27. California Education Code defines "degree" in Section 29001 as any "academic degree" or "honorary degree" . . . which signifies, purports or is generally taken to signify satisfactory completion of the requirements of an academic, educational, or professional program of study beyond the secondary school level or is a recognized honorary title conferred for some meritorious recognition.
28. California Education Code Section 29007 proscribes the issuance of any academic or honorary "degree" or "title" . . . which signifies, purports or is generally taken to signify satisfactory completion of the requirements of an academic or professional program of study beyond the secondary school level unless specified accreditation or financial standards are met.
29. California Education Code Section 29020 excludes the provisions of Sections 29003 to 29010 inclusive, of the Education Code, from applying to any diploma or course of instruction given by a bona fide church or religious denomination if such course is limited to instructions in the principles of that church or denomination.
30. Plaintiff's initial claim for refund on April 17, 1970, was for $10,377.20, being the amount levied against plaintiff's bank account by the Internal Revenue Service on March 19, 1970. Subsequently, the District Director of the Internal Revenue Service, on February 9, 1971, mailed to plaintiff a notice of deficiency totalling $11,099.07, including the amount already collected via levy upon plaintiff. Defendant counterclaimed for said sum herein on July 9, 1971.
Stipulation of facts
31. During the tax year in question, in accord with past practices plaintiff dispensed Honorary Doctor of Divinity certificates upon mail order request. Included was a twelve, later a ten, lesson packet which was mailed out for a suggested free will offering of $20.00. Those who could not afford $20.00 were provided with the lessons and certificates free. A flyer was disseminated indicating plaintiff had set up this twelve lesson plan.
"If you receive these twelve lessons, one a week for twelve weeks, at the end of twelve weeks you will receive from the church an honorary doctor of divinity degree."
In actual practice, the lessons and the Honorary Doctor of Divinity certificate were dispensed simultaneously.
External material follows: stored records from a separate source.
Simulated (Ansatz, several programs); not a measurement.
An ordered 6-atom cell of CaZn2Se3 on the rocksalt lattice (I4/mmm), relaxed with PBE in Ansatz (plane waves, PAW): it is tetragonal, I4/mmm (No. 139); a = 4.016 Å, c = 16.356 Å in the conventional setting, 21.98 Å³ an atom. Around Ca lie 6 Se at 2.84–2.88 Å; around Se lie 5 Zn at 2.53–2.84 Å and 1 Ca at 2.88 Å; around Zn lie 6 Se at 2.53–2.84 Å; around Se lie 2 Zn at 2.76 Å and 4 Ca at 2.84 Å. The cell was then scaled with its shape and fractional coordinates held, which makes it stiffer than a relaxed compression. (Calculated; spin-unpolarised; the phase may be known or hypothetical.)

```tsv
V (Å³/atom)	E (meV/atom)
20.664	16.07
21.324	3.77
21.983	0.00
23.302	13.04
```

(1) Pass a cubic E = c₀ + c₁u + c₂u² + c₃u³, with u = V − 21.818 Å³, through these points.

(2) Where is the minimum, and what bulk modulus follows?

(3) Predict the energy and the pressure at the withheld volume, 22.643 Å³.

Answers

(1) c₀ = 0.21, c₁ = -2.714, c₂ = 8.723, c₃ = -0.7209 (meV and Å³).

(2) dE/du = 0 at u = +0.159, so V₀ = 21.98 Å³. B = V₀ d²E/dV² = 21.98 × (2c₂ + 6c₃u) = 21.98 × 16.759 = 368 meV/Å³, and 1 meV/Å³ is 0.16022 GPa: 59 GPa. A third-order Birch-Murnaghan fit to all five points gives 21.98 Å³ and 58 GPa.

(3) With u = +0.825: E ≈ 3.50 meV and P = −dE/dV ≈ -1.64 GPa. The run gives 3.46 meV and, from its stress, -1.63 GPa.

32. Plaintiff has stated these lesson plans are a basic, simple course of instruction in the principles of the church. No prior knowledge of the background of recipients was required. Issuance of the Honorary Doctor of Divinity certificate was based upon a good faith completion of the lesson plans. No testing or other verification was required.
33. Plaintiff ordained anyone for life gratis (upon request). Free will offerings were given but were never required as a condition of the issuance of ministers' credentials.
34. Request for ministers' credentials were largely mail order requests. Ministers' credentials were distributed by mail, at college rallies, and at other public meetings. For example, at one rally 3,000 were distributed.
35. Church charters were granted upon request, largely by mail.
CONCLUSIONS OF LAW
From its Findings of Fact, the Court concludes, as a matter of law, that the plaintiff should prevail. Certainly, one seeking a tax exemption has the burden of establishing his right to a tax-exempt status. An organization qualifies for an exemption under 26 U.S.C. § 501(c)(3) only if it is "organized and operated exclusively for religious . . . purposes. * * *" In the defendant's Memorandum in Support of its Requested Instructions, filed February 28, 1973, "the Government admits that the plaintiff passes the `organizational' test." The above Memorandum and the Stipulation of Facts filed September 18, 1973, further reveal that the defendant's only opposition to plaintiff's claim consists of two conclusions:
(1) That the issuance of Honorary Doctor of Divinity certificates by plaintiff is in opposition to public policy as expressed in the California Education Code; and
(2) That the ordination of ministers, the granting of church charters, and the issuance of Honorary Doctor of Divinity certificates by plaintiff are substantial activities which do not further any religious purpose.
The Court does not accept these conclusions. California Education Code Section 29007 specifically proscribes the issuance of either "academic" or "honorary" degrees and titles which signify, purport or are generally taken to signify satisfactory completion of the requirements of an academic, educational, or professional program of study beyond the secondary school level without proper accreditation or financial requirements. The statute is silent as to recognized honorary titles conferred for some meritorious recognition.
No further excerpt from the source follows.